Alain Rodrgiuez Lead Architect, Data Scientist at Teads
Teads is an innovative adserver. Our goals are to create links between advertisers and publishers and to provide the technical part to allow broadcasting video ads in an “outstream” way, so no more video content is needed to play a video ad.
I am the main data scientist and architect, in charge of storing our tracking data; used to provide real-time statistics and data used by our algorithm to chose the best ad to broadcast, millions of times, every day.
Cassandra at Teads
We use Cassandra in 3 distinct ways:
- We use a lot of counters to provide in real time statistics of the number of people exposed to any ad, or any website, and more.
- We store raw data to be able to grant (someday) more detailed statistics, crossing more dimensions, in a batch way, using hadoop.
- We store data to be able to give our algorithm data it needs to chose the best ad to display following set rules.
We started using Cassandra 0.8.0 about 2 years ago. We upgraded to each major release and are now using Cassandra 1.2.11.
We liked Cassandra’s main characteristics:
- No single point of failure (We has some SLA, and any down time is really expensive)
- Horizontal scaling (Using AWS, this is very easy and efficient)
- Write efficiency (We track a lot, so our use case fits well.)
- Presence of counters
- Peer to peer clustering, with no master/slaves.
We had no time to benchmark at this time to help us choosing the right technology so we did it after reading a lot on the web, and we chose Cassandra over HBase, mainly because of our use case which implies a lot of writes.
We now have one DC in AWS eu-west, with 28 nodes m1.xlarge, using Cassandra 1.2.11 and holding 300 GB data each.
We also have a replication factor set to 3 and make both reads and writes with a consistency level set to QUORUM.
We already tried opening a new DC and will go live with the second DC in a few weeks and a third should follow.
Advice on getting started
For the operational part, which is a very important part while using Cassandra, I think it is mandatory understand a bit of Cassandra internals. You need to understand how things work under the hood to be efficient. Cassandra needs a good configuration, and this configuration highly depends on your use case. You can’t just do things as other people do, it won’t necessarily work well for you.

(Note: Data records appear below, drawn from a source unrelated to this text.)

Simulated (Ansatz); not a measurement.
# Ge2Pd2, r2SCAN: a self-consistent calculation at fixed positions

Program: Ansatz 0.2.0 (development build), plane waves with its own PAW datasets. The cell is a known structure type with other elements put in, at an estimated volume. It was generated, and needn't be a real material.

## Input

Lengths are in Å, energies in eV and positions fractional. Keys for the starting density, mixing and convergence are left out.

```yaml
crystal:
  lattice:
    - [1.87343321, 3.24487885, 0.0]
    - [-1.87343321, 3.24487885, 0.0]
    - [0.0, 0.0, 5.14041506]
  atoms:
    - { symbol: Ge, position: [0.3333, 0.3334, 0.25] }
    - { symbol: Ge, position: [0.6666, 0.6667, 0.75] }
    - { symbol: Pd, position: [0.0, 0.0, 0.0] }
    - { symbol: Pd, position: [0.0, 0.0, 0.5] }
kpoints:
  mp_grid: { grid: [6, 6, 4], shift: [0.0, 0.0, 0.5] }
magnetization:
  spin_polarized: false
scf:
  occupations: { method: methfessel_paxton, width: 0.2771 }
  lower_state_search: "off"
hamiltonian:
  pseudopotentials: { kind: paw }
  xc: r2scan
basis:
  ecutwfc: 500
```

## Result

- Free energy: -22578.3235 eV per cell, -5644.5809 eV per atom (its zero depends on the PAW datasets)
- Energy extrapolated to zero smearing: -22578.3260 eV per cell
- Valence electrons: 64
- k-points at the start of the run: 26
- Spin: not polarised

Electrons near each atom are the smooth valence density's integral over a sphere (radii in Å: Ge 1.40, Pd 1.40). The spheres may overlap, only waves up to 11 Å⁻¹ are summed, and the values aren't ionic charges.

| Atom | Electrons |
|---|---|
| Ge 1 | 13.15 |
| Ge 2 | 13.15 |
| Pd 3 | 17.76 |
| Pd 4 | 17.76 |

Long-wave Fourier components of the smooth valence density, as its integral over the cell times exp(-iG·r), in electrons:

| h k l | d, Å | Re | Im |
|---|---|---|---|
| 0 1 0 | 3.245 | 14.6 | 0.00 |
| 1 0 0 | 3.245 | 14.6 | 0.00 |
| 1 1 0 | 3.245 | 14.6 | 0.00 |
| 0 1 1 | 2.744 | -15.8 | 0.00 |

So take the time to understand how this beautiful tool works, or you will regret it later.
Apache Cassandra community
The Cassandra community might be one of my favorite things about Cassandra. The community is active, all the time, and ready to help through multiple channels (irc, mails, github …).
Numbers can sometimes be more explicit than words: according to my Grokbase Cassandra user profile, I sent 274 mails to ask or answer questions. I am on the top 10 users using the mailing list. I almost all the time had answer to my questions and helped a lot of people.
Well, as you may have understood, the community is in the center of my Cassandra usage, and I think it should be this way for any user.